Saturday, April 12, 2008

Plio-Pleistocene butchery I just read a paper in the Journal of Archaeological Science by Braun, Pobiner, and Thompson titled An experimental investigation of cut mark production and stone tool attrition (see full ref below). My first thought was "Gee, another cut experimental mark paper? Didn't they do all of that 30 years ago?". Well, yes and no. A lot of work was done in the 1970s and '80s on identifying cut marks on bone that were a result of hominid activity and differentiating them natural sources. I even participated in a little experiment with Bunn when a young undergrad. We were asked to do various tasks on a carcass with stone tool flakes to see what sort of cut marks were produced. First we removed a leg quickly, as if we had stumbled upon a carnivore kill and wanted to grab a hunk of meat before said carnivore returned (all the while Bunn shouting stuff like "Hurry! The hyenas are at the top of the hill over there!"). Then we were able to take our time -- as if we had killed the critter -- and remove a leg carefully, getting all that we could. The idea was to differentiate scavenging from hunting just from the character of the cut marks.

This study is not looking at cut marks per se but at edge damage resulting from butchery. My second thought was "Nobody has done this before? I did that as a lab project in my second year of grad school." Really, I took a few flakes and measured edge damage after I had used them in different ways on different materials. Pretty interesting, I should try to find that and post the results.

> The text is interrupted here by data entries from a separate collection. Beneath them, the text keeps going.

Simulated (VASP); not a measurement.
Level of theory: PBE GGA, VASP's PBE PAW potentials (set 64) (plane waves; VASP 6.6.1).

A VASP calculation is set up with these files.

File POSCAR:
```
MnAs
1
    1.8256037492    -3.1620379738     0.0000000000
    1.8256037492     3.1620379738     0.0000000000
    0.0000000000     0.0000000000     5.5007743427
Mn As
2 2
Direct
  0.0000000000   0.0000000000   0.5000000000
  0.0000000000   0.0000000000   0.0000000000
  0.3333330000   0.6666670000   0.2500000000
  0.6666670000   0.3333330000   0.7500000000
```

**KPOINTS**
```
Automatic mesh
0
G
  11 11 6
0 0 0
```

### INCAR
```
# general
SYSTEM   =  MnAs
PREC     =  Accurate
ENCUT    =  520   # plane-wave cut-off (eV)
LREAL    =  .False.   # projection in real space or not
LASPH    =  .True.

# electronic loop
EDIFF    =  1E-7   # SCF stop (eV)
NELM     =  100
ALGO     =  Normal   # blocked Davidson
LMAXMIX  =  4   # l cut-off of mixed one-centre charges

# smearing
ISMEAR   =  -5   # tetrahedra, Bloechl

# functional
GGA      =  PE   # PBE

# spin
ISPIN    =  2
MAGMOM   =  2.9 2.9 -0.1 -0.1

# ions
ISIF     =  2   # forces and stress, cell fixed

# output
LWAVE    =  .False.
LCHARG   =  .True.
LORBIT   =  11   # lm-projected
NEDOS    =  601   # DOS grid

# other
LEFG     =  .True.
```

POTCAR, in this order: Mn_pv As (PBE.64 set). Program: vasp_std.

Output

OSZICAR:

Anyhoo, here is the abstract:
In discussions of Paleolithic hominin behavior it is often assumed that cut marks are an unwanted byproduct of butchery activities, and that their production causes the dulling of stone tool edges. It is also presumed that Paleolithic butchers would have refrained from making cut marks to extend the use life of their tools. We conducted a series of butchery experiments designed to test the hypothesis that cut marks affect the use life of tools. Results suggest cut marks are not associated with edge attrition of simple flake tools, and therefore it is unlikely that Paleolithic butchers would have avoided contact between bone surfaces and tool edges. Edge attrition is, however, significantly greater during skinning and disarticulation than during defleshing. This suggests that skinning and disarticulation activities would require more tool edges relative to butchery events focused purely on defleshing. Differences between the number of cut-marked bones relative to the number of stone artifacts deposited at taphonomically comparable archaeological localities may be explicable in terms of different types of butchery activities conducted there, rather than strictly the timing of carcass access by hominins. Archaeological localities with higher artifact discard rates relative to raw material availability may represent an emphasis on activities associated with higher edge attrition (e.g. skinning or disarticulation).


They are differentiating three activities: Skinning (self explanatory), disarticulation (removing limb bones from the axial skeleton and removing bones from one another), and deflishing (removing the meat from the bone). What they showed is that edge attrition -- wearing down of the cutting edge -- was not statistically associated with the number of cut marks observed on the bones. That is, cut marks are not predictive of edge damage and eventual discarding of the tools:

Given that two of the three measures of edge attrition show
highly significant differences between certain butchery activities,
we conclude that there are much higher attrition rates in
flakes used for skinning and disarticulation than those used for
defleshing only.


Their conclusion:
The results of our experiments provide no statistical support
for Bunn’s (2001) inference that hominins took measures
to reduce the likelihood of tool-bone contact because of potential
edge dulling caused by cut mark production. Our results also lead to the expectation that tool discard behavior should
not necessarily be associated with high frequencies of cutmarked
bone, and this expectation can be tested at a variety
of archaeological localities. A brief investigation of stone artifact
discard patterns at Early Stone Age sites suggest that
hominins are discarding artifacts at very high rates even at
sites when there is very little evidence of butchery activity
(Table 4). However, we still expect that stone tool discard rates
may be associated with the degree of edge attrition. Given the
differences in tool edge attrition described in this study, the
frequency of different types of tasks may have had a substantial
effect on rates of tool discard at different archaeological localities.
This raises the possibility that stone tool discard was
linked to butchery activities that did not always result in
high numbers of cut marks.


Thus, cut marks are not indicative in and of themselves of greater use wear and wastage of stone tools (and hence greater discard rates). They mention other possible sources of discard rate variation, prominently featuring raw material quality and availability. These have been shown to affect the degree to which stone tools were curated and discarded: rare and distant materials were more heavily conserved whereas abundant materials were used somewhat wastefully (I have some discussion and references of that here).

BTW, they used way more techy measures than I did in my little study. I weighed the flakes as they did but instead of calculating area with a fancy digital imaging technique, I drew a line parallel to the edge and measured the distance to the edge in several places. That way I could who the rate at which the edge was being ground down. I don't recall if I measured edge angle. . .but I did note the kind of wear that was being inflicted on it (flaking vs polishing vs crushing).

Ref: David R. Braun, Briana L. Pobiner, Jessica C. Thompson 2008 An experimental investigation of cut mark production and stone tool attrition. Journal of Archaeological Science 35:1216-1223.